By Jamil Bhatti
ABBOTTABAD, Pakistan, May 3 (Xinhua) — The death of Osama bin Laden in Pakistan demanded critics who termed Pakistan a safe heaven for al-Qaeda members in the past to change their views as this heaven has been proven as the hunting cage of al-Qaida’s top leadership, Pakistanis said on Tuesday.
People talking to Xinhua showed their deep concerns over the behavior of Western media to Pakistan in war against terrorism. ” We have lost thousands of our innocent people and billions of dollar assets in this war but even then they are negative about our role,”said a resident in Abbottabad, the city where bin Laden was killed.

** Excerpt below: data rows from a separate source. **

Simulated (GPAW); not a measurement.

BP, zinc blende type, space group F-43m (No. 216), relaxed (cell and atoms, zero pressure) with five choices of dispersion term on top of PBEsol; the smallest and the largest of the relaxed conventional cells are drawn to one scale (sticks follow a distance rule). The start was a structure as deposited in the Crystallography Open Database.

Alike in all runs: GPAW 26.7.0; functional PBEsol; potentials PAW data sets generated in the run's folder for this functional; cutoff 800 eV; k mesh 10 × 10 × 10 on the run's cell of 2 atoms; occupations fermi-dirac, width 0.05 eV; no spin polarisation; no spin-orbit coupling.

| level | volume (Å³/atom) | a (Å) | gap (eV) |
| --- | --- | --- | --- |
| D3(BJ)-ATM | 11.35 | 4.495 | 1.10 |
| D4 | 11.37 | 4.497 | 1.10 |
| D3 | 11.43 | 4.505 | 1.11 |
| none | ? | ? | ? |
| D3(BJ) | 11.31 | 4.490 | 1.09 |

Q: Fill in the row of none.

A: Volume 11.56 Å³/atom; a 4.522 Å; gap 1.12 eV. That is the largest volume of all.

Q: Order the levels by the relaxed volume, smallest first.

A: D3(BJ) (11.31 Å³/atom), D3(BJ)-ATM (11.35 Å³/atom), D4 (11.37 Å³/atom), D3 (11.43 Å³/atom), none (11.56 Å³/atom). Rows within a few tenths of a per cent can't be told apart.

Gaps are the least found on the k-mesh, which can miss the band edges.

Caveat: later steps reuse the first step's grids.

Osama, al-Qaida’s founder and chief, was the latest one of the eight al-Qaida leaders killed or arrested in Pakistan since the 9/ 11 incident, the attack that left over 3,000 people dead in New York and also triggered U.S.-led war against Taliban and al-Qaida in Afghanistan.
Osama bin Laden was killed on Monday morning in a direct U.S. army operation in Abbottabad, a cantonment district with a population of over 800,000 some 100 kilometers away from capital Islamabad.
Here are the details about the other top al-Qaida leaders, who were hounded in Pakistan.
Seven months after the 9/11 the first top al-Qaida member arrested from Pakistan was a Saudi Arabian national Abu Zubaydah. Pakistani secret intelligence and American FBI, in a joint operation, raided a house in March 2002 in Faisal Town area of country’s industrial city of Faisalabad and arrested him injured.
Zubaydah was considered as the integral part of the al-Qaida as being the close aid to bin Laden and in-charge of communications in international operations. He has been in U.S. custody since arrest.
In September 2002, another al-Qaida leader Ramzi bin al-Shibh was also traced and arrested by the Pakistani security agencies from its southern coastal city of Karachi. Shibh is a detainee at Guantanamo Bay as an accused of being the facilitator of 9/11 attacks, and suspect of attacking and destruction of American warship USS Cool in 1998.
The arrest of Khalid Shaikh Mohammed, one of the al-Qaeda’s top four characters, in March 2003 from Islamabad’s adjacent city of Rawalpindi was the highest profile success of the time.
The highest importance of 25 million dollar head money man was measured when former U.S. President J.W. Bush announced his arrest and said U.S. has got the mastermind of 9/11 attacks.
Ahmed Khalfan Ghailani, the suspect of planning of attacks on U. S. embassy in Kenya in 1998, was handed over to America after Pakistani forces arrested him from the country’s eastern border city of Gujrat in July 2004.
In May 2005, Pakistani forces succeeded to arrest al-Qaida number three leader Abu Faraj al-Libi, the in-charge of al-Qaida in Pakistan and allegedly responsible of attacks at Pakistan’s then president Pervez Musharraf. Both Pakistan and U.S. had announced head money for his arrest.
In 2008, American forces raised the number of drone strikes in Pakistan’s northwestern tribal areas to hunt the al-Qaida militants.
Abu Lais al-Libi was the first-ever al-Qaida’s main commander who was hit by the drone missile in Pakistan’s northwestern tribal region of North Waziristan, bordering Afghanistan, during the last week of January of 2008.
In May 2010, al-Qaida had to face a big loss when a missile fired from the pilotless U.S. drone killed its senior most leader Mustafa Al Yazid in Pakistan’s northwestern tribal areas. He appeared as the in-charge of operations in Afghanistan, and the number three in rank after the death of Abu Ubaidah al-Banshiri following Osama and Ayman al-Zawahiri.